Automatic, configurable data cleansing for pandas DataFrames
Project description
autoclean-dataframe
A Python library for automatic, configurable data cleansing of pandas DataFrames with detailed reporting. Clean messy tabular data quickly using declarative configuration.
Features
- Declarative Configuration: Define cleaning rules using Python dicts, Pydantic models, or YAML/JSON files
- Comprehensive Cleaning Operations:
- Missing value imputation (mean, median, mode, constant, forward/backward fill)
- Type conversion with intelligent error handling
- Whitespace and text normalization (strip, case conversion)
- Categorical normalization and value validation
- PII masking (email, phone, custom patterns)
- Outlier detection and handling (flag, remove, or clip)

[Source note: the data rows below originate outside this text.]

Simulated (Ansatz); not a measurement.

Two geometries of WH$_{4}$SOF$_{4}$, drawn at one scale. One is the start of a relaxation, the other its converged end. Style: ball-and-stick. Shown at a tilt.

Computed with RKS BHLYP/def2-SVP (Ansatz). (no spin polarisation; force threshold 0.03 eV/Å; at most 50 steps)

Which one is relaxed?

- Duplicate removal and empty row/column handling
- Smart Defaults: Quick
auto_clean()function for common scenarios - Detailed Reporting: Track all changes with human-readable summaries and machine-parseable JSON
- Configurable I/O: Load/save configurations from YAML or JSON files
- Type-Safe: Full type hints with Pydantic validation
- Testable: Immutable operations return new DataFrames
Installation
pip install autoclean-dataframe
Quick Start
1. Automatic Cleaning (Easiest)
from autoclean_dataframe import auto_clean
# Apply smart defaults: remove duplicates, infer types, detect outliers
df_clean, report = auto_clean(df)
print(report)
2. Programmatic Configuration
from autoclean_dataframe import (
clean_dataframe,
DataCleanConfig,
GeneralCleanConfig,
ColumnConfig,
TypeConversionConfig,
MissingValueConfig,
)
config = DataCleanConfig(
general=GeneralCleanConfig(
remove_duplicates=True,
drop_fully_empty_rows=True,
),
columns={
"age": ColumnConfig(
column_name="age",
type_conversion=TypeConversionConfig(target_type="int"),
missing_values=MissingValueConfig(strategy="mean"),
),
"email": ColumnConfig(
column_name="email",
strip_whitespace=True,
to_lowercase=True,
),
}
)
df_clean, report = clean_dataframe(df, config)
print(report)
3. YAML Configuration
Create config.yaml:
general:
remove_duplicates: true
drop_fully_empty_rows: true
columns:
age:
column_name: age
type_conversion:
target_type: int
missing_values:
strategy: mean
email:
column_name: email
strip_whitespace: true
to_lowercase: true
pii:
pii_type: email
Then in Python:
from autoclean_dataframe import load_config, clean_dataframe
config = load_config("config.yaml")
df_clean, report = clean_dataframe(df, config)
Core Features
1. Missing Value Handling
MissingValueConfig(
strategy="mean", # "mean", "median", "mode", "constant", "forward_fill", "backward_fill", "drop_row", "none"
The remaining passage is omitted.